A fierce, vocal, passionate group of people are the ones leading the decentralization movement. They highly value its autonomy and advocate for decentralization on behalf of the Greater Good.
Today, the number of purists who care about the ethics of decentralization is relatively small, yet it represents a critical component in seeing the future of decentralization. Early adopters are more likely to care about transparency and the value of a democratized Wall Street than the average user. The middle of the bell curve will need persuading that Web3’s incentives — like lower transaction fees vs. a central bank (someday) or getting paid to allow a company to use your personal data — validate engaging in something new and unknown. Even some early adopters are getting hit by thieves who are faster to take advantage of security loopholes in today’s burgeoning Web3.

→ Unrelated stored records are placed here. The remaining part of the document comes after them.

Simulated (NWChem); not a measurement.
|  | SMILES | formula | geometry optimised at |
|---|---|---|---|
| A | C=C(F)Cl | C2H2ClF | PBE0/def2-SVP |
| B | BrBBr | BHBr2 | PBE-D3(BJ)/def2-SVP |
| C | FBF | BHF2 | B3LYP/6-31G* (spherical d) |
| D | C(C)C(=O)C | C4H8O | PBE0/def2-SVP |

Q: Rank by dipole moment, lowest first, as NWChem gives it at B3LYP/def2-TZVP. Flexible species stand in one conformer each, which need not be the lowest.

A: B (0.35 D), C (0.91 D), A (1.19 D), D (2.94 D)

Overcoming the ambivalence of the many will be critical to Web3’s adoption, and that’s not only related to why Web2 isn’t trustworthy. It’s also critical because for Web3 to succeed, we may have to change how we pay to use the Internet, leading to my next unpopular opinion.
Convincing users to pay for Web3’s Creator Economy remains a challenge.
The Creator Economy is the movement of individuals creating internet content and media that is consumed, and it plays a significant role in driving Web3 forward. This Creator Economy is driving engagement, but millions of creators also seek to monetize their creativity. Increasingly, we are seeing creators charging for their experiences, sometimes in novel ways. It’s easier than ever to do that on Web3, where your crypto wallet can easily tap into the sites you visit, and cryptocurrency micropayments should be easy to make.
But consumers aren’t used to paying for engagement. We get tons of the internet for free today, but it comes at a cost: our personal data. This harkens back to Redditor blue beetle’s famous quote in an August 2010 thread:
“If you are not paying for it, you’re not the customer; you’re the product being sold.”– Andrew Lewis, aka blue beetle on Reddit
With the centralized Web2 economy, the questionable use of personal data has been widely publicized and criticized, evidenced by the backlash against Google and Facebook over the past few years. That said, user data collection has long been the currency companies use in exchange for free experiences. Consider social media platforms like TikTok. Or collaboration tools like Google Docs. Or news sites like CNN.com.
User data collection drives the effective ad targeting these companies use to drive their advertising revenue. This is what allows them to forego subscription costs. Thus, to build Web3 business models, decentralized applications (dapps) will likely do one of the following:
- Require users to opt-in to data collection (like we see in Web2), but with transparent user data on the blockchain. This would allow users to verify what is happening with their data. Given that some understand what happens with their data, it will be interesting to see whether consumers are interested in having control of their data on the blockchain. This is also given the collaborative nature of the community.
- Reward users who opt-in to data collection with reduced or free site usage, charging higher fees to users who do not share their data.
- Reward users who opt-in to data collection with public-or-proprietary cryptocurrency or tokens they can use to pay for experiences or products.
- Create a business model that doesn’t rely on customer data, with enough substantial value that their site validates subscription usage fees, or uses publicly available data from the blockchain.
Selling, gamifying, tokenizing engagement
Selling within this new value model, and gamifying and tokenizing engagement is a critical step in bringing Web3 from the margins into the center of Internet interactions. Younger demographics have shown to be keener on expecting rewards for engaging with a brand. In fact, 78 percent of Millennials are more likely to select a brand with a loyalty/rewards program.* By the time Web3 truly emerges as a prominent aspect of the web, tokenized engagement might already be a larger portion of the actual economy.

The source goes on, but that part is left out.